Participants must be capable of reasoning and understanding the meaning behind the activity rather than just the simple objective. This activity is suitable for a mature Grade 4 class and older participants.


Space Required: This activity requires enough space for participants to run around freely, as well as enough space for participants to sit in a circle to debrief.



– No materials required



No set-up required for standard activity. However, if the activity space is large facilitators may wish to create a “playing zone” by marking the floor with painters tape.



The objective of this activity is for participants to consider how they work in groups, how they listen to each other, the choices they make as individuals, and how those choices affect others, etc etc.


Facilitator Guidelines:

  1. Ask all participants to stand inside the playing area (taped area, or space in room)
  2. Instruct participants to raise their right hand and point their index fingers to the sky. Tell them that this will be their “sword”.
  3. Ask participants to place their left hands behind their backs with the palm facing out. Tell them that this is their “heart”
  4. In the first round tell the participants: “The objective of the game is for you to stay in the game of life! Go” (allow them to start to play).
  5. After they have eliminated all but one player, start the second round.
  6. In the second round tell the participants: “The objective of the game is for you to stay in the game of life! Go!” (allow them to start to play)
  7. After they have eliminated all but one player, start the third round.
  8. In the third round tell the participants ” The objective of the game is for everyone to stay in the game of life! Go! (allow them to start to play)
  9. After they have eliminated all but one player, and if they have not “figured out the trick” to keep everyone alive yet, start the last round.
  10. In the last round tell the participants: “the objective is for everyone stay in the game of life! Go!”
  11. Participants must follow these rules:
  12. If you step out of the playing field you are out (either the taped area, or a designated area in a space).
  13. If you stab someone in the heart they are out.
  14. Hearts may not be purposely covered.
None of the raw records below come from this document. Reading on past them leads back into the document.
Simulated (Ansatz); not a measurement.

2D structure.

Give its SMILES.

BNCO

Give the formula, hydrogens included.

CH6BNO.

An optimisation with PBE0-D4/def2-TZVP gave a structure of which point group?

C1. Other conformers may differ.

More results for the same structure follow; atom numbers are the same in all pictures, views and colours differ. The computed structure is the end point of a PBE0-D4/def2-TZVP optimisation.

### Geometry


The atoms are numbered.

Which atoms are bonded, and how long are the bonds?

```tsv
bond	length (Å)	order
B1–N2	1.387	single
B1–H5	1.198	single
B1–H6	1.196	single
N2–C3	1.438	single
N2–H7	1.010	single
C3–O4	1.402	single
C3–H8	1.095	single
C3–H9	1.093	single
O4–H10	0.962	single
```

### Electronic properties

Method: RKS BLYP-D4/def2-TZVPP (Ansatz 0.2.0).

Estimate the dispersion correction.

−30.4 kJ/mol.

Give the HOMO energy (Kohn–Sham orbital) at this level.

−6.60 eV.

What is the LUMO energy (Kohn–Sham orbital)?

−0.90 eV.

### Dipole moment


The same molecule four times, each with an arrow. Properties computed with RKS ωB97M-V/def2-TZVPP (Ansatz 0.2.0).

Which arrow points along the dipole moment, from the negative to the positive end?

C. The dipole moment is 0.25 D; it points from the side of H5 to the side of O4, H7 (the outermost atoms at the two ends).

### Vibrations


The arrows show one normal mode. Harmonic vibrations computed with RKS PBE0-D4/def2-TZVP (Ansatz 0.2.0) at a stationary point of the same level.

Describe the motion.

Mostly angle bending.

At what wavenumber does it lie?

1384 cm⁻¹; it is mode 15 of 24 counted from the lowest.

General Debrief Questions:

The debrief for this activity is largely determined by whether or not the participants were able to keep the entire group alive.

What happened?

How did you stay alive?

To those of you who managed to stay alive the longest, what was your strategy? Why did you feel you needed to kill others?

Do you feel that in order for you to be successful in life, others have to be unsuccessful?

How do others support you in your life?

How can you support others? (Classmates, colleagues, etc).









Take A Stand

Take A Stand

Approximate Time: 20- 45 minutes

Minimum Group Size: 3 people

Maximum Group Size: 200 people


Age/ Level:

Participants must be able to consider their values and viewpoints, and empathize with others, in order to take part in this activity. Recommended for Grade 4 and up.


Space Required:

A room large enough for all participants to gather in the centre of the room, and then spread out into four corners of the room with enough space for private discussions.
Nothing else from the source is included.